With the winter transfer window coming up in around six weeks, the rumors and speculation about potential deals and moves is plentiful, with defending European champions Chelsea no exception to that.
The Blues have been linked to a number of high-profile stars in world football regarding potential transfers, with their latest one being Everton's Marouane Fellaini.
Roman Abramovich is ready to break the bank and splash £30 million on in-form Everton midfielder Marouane Fellaini in January.
The Belgian has dazzled for David Moyes' side this season and scored his sixth goal of the campaign on Saturday as Everton came from behind to beat Sunderland at Goodison Park.
Now Chelsea’s billionaire owner is keen to bring Fellaini to Stamford Bridge to deputise in midfield.
The reports come after Fellaini himself told reporters earlier in the week that he desires to play in the UEFA Champions League, and that if he is forced to move from Everton in order to do that, then he is willing to make such a move.
Fellaini is believed to have told reporters in Belgium that "I've seen everything with Everton and in January or at the end of the season, I will turn to a new club or a new league" (per The Daily Mail).
And if the comments are a true reflection of where the midfielder's mind is currently at, then it stands to reason that Chelsea could well tempt him into a move to Stamford Bridge with a £30 million deal and the promise of Champions League football.
Everton are a cash-strapped club and would find it hard to turn down £30 million—even for arguably their best player this season—and know that they could still make a run at the Champions League next season without Fellaini, albeit a more difficult one.
So in that respect, the transfer could work.
The biggest question mark over this deal for me are why Fellaini would want to leave Everton and whether or not Chelsea truly need or can best utilize the Belgium international in their squad.
The Toffees are looking in excellent form this season and are placed to launch their best attack on a top-four spot better than they have been in years gone by. Their defense is sound, their attack is good and they are playing quality football.
Why would Fellaini want to leave that? And why, of all times, would he choose to leave now when the club are on the cusp of being an elite team?
If his desires are truly to play Champions League football, then surely it makes just as much sense for him to remain with Everton and try and consolidate on the club's strong start to the season—and aim for that elusive top-four finish.
David Moyes echoed similar sentiments during the week, when discussing the rumors of Fellani leaving his club (per The Daily Mail):
Everyone knows where he [Fellaini] is and if they want to come watch him, then that's up to them.
But Felli knows what I think and I know what he thinks, and I think more than anything, he'd love to take Everton into the Champions League—and that's what we'll try and achieve.
The other aspect of this transfer that doesn't seem to add up is how Fellaini would work in the Blues' attack—should he make a transfer—given all the attacking talent and skill that Roberto Di Matteo currently has at his disposal.
The Belgian international has played as a central attacking midfielder in all 10 appearances for Everton this season according to WhoScored—netting six goals and three assists in that time—and thriving in the role.

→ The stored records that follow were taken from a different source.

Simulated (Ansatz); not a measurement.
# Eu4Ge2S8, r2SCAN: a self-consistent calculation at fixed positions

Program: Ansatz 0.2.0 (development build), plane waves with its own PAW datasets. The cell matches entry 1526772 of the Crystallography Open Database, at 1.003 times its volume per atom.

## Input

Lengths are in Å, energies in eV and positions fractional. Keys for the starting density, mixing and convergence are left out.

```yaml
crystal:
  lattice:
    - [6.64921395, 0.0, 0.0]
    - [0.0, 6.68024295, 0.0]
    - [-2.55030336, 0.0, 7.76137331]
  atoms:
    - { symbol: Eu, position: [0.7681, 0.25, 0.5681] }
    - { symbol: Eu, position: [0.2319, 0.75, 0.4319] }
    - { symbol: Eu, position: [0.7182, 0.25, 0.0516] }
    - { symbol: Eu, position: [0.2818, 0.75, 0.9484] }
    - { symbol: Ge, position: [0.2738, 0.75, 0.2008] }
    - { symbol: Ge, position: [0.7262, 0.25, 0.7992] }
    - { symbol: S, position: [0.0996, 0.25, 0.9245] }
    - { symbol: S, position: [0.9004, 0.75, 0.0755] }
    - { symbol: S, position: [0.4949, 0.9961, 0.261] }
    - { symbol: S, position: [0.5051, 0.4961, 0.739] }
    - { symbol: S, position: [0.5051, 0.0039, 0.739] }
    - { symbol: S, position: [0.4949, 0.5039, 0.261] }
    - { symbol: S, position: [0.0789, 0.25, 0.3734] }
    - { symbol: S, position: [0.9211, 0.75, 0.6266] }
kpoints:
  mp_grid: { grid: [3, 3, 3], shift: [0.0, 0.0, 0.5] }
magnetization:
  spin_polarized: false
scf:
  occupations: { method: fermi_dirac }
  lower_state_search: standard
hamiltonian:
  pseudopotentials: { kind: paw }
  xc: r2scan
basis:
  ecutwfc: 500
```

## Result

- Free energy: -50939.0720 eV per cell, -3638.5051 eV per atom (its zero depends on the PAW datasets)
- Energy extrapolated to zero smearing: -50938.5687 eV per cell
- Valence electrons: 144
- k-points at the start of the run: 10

However, you would have to think that spot would be available to him at Chelsea.
The Blues already have Spanish international Juan Mata as their No. 10 and having already accommodated Eden Hazard and Oscar, you would have to consider it unlikely that they could now fit in the Belgian international as well.
The addition of Fellaini would give them arguably four genuine No. 10's—Fellaini, Mata, Hazard and Oscar—all of whom would command significant playing time.
The Blues simply would not be able to fit all four players into a four-man defense, so unless they wanted to adopt a three-man back line, the decision to bring in Fellaini would seem like somewhat of a bizarre managerial decision from Di Matteo.
And just on that for a moment, if Chelsea were to go to a three-man back line, they would most likely then cost John Obi Mikel and Ramires starting positions, as well as Frank Lampard and Victor Moses. I've tried to show this on the right hand side.
So while the decision to bring in Fellaini from Everton might seem to work in terms of cost (which wouldn't be a problem) and motive, the transfer would not make any sense in terms of tactics as well as the Belgian international's decision.
Chelsea would be interested in Fellaini—as are no doubt many teams in world football—but to say they will make a bid for the 24-year-old would make a move to Stamford Bridge over a number of other clubs, including Everton, is a bit of a stretch.
It doesn't make sense, even for Roman Abramovich.
Which surely, is saying something about the likelihood of this one.
Will Chelsea make a move for Marouane Fellaini this winter?